Cricket: How criticism can be a catalyst for unity

IN CASE anybody thinks differently, it is worth pointing out that the England dressing-room was full of profoundly disappointed men after the Second Test defeat against New Zealand. History had been made. It was the first time in more than 60 years of trying that the Kiwis had won at Lord's.

We knew we had played badly, we knew we deserved to lose. After the match was over, after the deeds which led to our downfall had been committed we had an honest, open meeting. There was no point in hiding, there was no hiding place. The second innings in which we needed 172 to make the opposition bat again had contained some ill-judged strokes.

Both Alec Stewart and Mark Butcher would probably play different shots if they had their time again. I certainly would. I had got myself in, I was feeling settled if a little perplexed by the New Zealanders' defensive tactics. Then I received a wide one outside off stump and thought it deserved punishing. I went for it and edged behind. Maybe it was too wide, it was a misjudgement and I have to admit that.

So it was a sombre mood and in its wake the defeat has brought castigation and derision. That is part of playing sport in the public eye, under the spotlight. Any honest assessment of England's performance both in the first innings and second innings at Lord's would have to conclude the obvious: we did not score enough runs to put the opposition under pressure.

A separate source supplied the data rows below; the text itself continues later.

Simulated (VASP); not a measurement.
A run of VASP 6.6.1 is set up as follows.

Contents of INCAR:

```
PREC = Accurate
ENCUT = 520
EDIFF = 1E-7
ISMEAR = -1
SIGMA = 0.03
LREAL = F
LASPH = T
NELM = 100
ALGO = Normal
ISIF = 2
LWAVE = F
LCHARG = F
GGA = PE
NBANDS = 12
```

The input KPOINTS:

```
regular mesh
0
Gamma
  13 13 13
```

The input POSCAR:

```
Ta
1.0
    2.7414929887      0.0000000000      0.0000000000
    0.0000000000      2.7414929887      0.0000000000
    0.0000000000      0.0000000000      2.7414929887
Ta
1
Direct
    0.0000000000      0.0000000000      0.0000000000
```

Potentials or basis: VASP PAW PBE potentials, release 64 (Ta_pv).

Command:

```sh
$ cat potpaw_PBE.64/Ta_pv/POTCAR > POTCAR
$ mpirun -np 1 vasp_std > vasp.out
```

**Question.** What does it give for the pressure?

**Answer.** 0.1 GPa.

There are one or two observations that should be made. Batting in a Test match is a question of balance and tempo. In Australia last winter England were bombarded with criticism for not being more assertive in taking the attack to the Aussies. At Lord's, before we set out to cut the deficit, we decided that we would do so by selective attacking.

After the new-ball overs the Kiwis' tactics became somewhat introverted. Suddenly, they did not play as if they had a commanding lead. They were containing. This heightened England's difficulty but we played some shots. Now these proved to be ill-advised because we got out. But this balance factor remains a delicate one.

On the one hand we might be expected to attack, to play shots, on the other we are mindful that it is a five-day game, that innings can be eked out through sheer graft. Balance and tempo.

At Edgbaston, England won with a deliberate policy of attack and it came off. The side were heroes, now we are villains. It was noticeable at Lord's last Saturday night as Aftab Habib and I were batting. The position was obviously perilous, England were three wickets down and up against it and we were cautious. Sections of the crowd slow-handclapped. Balance and tempo.

Batting is a knife-edge occupation. There is an element of risk in every shot you play. Half-volleys can be nicked to the keeper. It is the fine judgement that we got wrong last weekend. The criticism is bound to have an effect on the side in some form and might infuse doubts in some. But it must also, as I have stressed before, act as a catalyst for uniting the side.

England played badly but they have to remain positive, to go to Old Trafford seeking that balance once more - prepared to play six good balls in a row or 18 good balls in a row and hit the bad one when it comes along.

It might also be pertinent to remember on the eve of the Third Test that it is 1-1 in the series, that despite the criticism that has been levelled at England, there is still plenty to play for, the team are not behind. That, I reckon, is a crucial point in assessing the damage so far.

It would have been useful for all the England batsmen to have a Championship match after the Second Test and before the Third. For batsmen playing for England that can be a good combination: Test, Championship, Test, Championship. But the peculiarities of the fixture list have not allowed it.

None of the batsmen who played at Lord's - which is not to say, of course, that they will be the batsmen who are selected for Manchester - has had a chance to play a long innings in a four-day match since. This is not exactly helpful. Nasser Hussain's Essex are playing in one of the three Championship matches but, of course, Nasser is not fit. His broken finger last Saturday had an effect on the team, of course it did. So early in his tenure it was a rotten accident. He is batting so well we must hope he is fit. But we can cope without him. As for the replacement captain, should there need to be one, well if Michael Atherton were to be selected in the side and asked to lead it, I don't think any player would object.

Finally, a word for New Zealand. They are a solid unit with some decent bowlers who got it where it counted at Lord's. But they can be beaten and it is England's job at Old Trafford to ensure that they are. It will be interesting to hear the reaction then.